Supergrass
Road To Rouen

Capitol 2005

Supergrass’ career starts now. But will anyone even feel it.

Gaz Coombes has been depressed since I Should Coco, but now his mum’s dead. It has caused him to take, oh life, seriously and pass over the jizz of dorkness that makes you depressed at even seeing In It for the Money or Life on Other Planets amongst a CD rolodex of Biz3 shit. Always running through a cloud trying to drive waiting for a girl coming in on the 315. But now the black stuff has come up and fucked their glam up.

“The loneliness of times…We were younger, oh, the way you turned my hand, woahy, woah.” Existing in a continuum where they’ve been loosely tied to a chair to make New Musical Express smile a crack, they’ve danced miles for a discrete guess-pass to Brit-rock’s ambiguous top-tier (that smelly shelf of ‘90s melancholy balls, yuck), earning melodramatic contempt and autograph requests (sure). Forever square, they dangle as an anomaly of category-hopping, almost-there arses.

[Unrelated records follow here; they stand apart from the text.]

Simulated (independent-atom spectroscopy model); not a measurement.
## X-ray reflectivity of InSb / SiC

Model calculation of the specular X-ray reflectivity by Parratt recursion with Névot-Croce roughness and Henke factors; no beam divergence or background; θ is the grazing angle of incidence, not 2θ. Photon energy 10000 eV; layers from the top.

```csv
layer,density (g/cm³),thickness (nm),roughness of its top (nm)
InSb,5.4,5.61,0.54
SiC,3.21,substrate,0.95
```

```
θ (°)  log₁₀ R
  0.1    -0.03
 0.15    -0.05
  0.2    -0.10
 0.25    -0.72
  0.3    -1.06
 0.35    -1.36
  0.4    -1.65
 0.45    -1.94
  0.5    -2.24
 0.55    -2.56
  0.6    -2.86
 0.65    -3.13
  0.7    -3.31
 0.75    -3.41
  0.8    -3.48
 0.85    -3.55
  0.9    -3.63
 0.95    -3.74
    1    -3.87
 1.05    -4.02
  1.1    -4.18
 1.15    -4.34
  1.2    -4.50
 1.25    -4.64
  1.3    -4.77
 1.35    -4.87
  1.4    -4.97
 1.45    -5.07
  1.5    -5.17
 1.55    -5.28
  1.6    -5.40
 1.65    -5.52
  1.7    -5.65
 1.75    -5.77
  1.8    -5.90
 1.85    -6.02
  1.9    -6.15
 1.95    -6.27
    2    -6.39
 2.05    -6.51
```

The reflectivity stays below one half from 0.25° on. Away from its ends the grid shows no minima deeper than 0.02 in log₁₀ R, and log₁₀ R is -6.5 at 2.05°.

Here comes a psychedelic, leveling surrender and record to save-face. Not similar to BRMC’s Howl, as they don’t possess a vanity basin or label woes to distance with oh, say acoustic blues. Grumbles. Out of Spazzville they arrive, 11 years late, composing rock to stain their artsy middling; finally, their music leads nowhere. If the hip won’t grow-up, will death make them diss the flash and create something? This album cover is horrible though.